The annual series of classical music concerts held during the summer months in London’s Royal Albert Hall has become a Britiish institution. The Promenade Concerts – now known simply as The Proms – have been running for 110 years. What has also become an institution is the Last Night of the Proms, where the second half of the concert always includes the same three pieces: Elgar’s Pomp and Circumstance march, Henry Wood’s Fantasia on British Sea Songs and Parry’s Jerusalem. The concert is invariably broadcast on BBC TV, and I invariably watch it.
I have to say though, that I am getting increasingly disenchanted by the trio of pieces that concludes the concert. Not because they aren’t good music – they are – but because the atmosphere in which they are received comes across to me as jingoistic little englander nationalism of a particularly creepy kind. A point taken up by Anthony Holden’s review of the last few concerts in today’s Observer.
That feeling was hammered home again to me while watching last night’s performance. And what I thought was especially interesting was the audience in the Royal Albert Hall – that sea of thousands of faces: they were overwhelmingly white. Where were the black or the brown faces? I did not see any, and believe me, I was looking. I did see a very few Chinese or Japanese faces in the audience, but surely the enjoyment of classical music is not confined to the British white middle classes?

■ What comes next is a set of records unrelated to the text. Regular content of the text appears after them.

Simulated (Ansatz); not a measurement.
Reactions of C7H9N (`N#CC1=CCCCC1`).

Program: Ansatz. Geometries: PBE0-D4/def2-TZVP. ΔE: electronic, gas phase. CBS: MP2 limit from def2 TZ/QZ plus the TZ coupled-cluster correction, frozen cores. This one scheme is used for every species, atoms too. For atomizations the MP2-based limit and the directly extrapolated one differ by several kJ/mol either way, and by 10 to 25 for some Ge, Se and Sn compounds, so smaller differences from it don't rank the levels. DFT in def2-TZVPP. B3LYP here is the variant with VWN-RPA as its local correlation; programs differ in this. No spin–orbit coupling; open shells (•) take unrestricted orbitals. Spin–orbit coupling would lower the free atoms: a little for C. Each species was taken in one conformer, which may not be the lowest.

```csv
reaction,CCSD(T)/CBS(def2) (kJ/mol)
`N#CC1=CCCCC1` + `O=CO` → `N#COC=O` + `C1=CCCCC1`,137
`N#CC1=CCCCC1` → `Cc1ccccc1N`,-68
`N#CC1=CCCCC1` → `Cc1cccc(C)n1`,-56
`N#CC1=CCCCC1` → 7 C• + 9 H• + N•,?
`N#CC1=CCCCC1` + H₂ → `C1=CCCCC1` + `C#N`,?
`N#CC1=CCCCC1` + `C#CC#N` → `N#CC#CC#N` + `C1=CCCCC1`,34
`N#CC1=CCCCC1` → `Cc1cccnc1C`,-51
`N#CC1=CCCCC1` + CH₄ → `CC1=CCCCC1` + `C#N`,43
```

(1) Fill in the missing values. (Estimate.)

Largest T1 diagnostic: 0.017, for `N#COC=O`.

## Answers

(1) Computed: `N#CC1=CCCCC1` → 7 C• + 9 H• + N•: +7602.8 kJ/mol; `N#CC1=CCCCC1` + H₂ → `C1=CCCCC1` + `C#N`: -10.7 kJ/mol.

When I lived in London, I went to quite a few Proms – including one Last Night. And yes, I waved and shouted and sang along with everybody else, and perhaps it is just a bit of fun – that is how I viewed it at the time anyway. But that season, I was also in the audience for the concert on the night before the Last Night – and at that time, there was also something of a tradition to include Beethoven’s Ninth Symphony as the finale. And that, to me, was something far better – the Ode to Joy filled my soul and made it one of the great musical experiences of my life. These days, Pomp and Circumstance and Jerusalem come with too much baggage for me to be able listen to them without prejudice.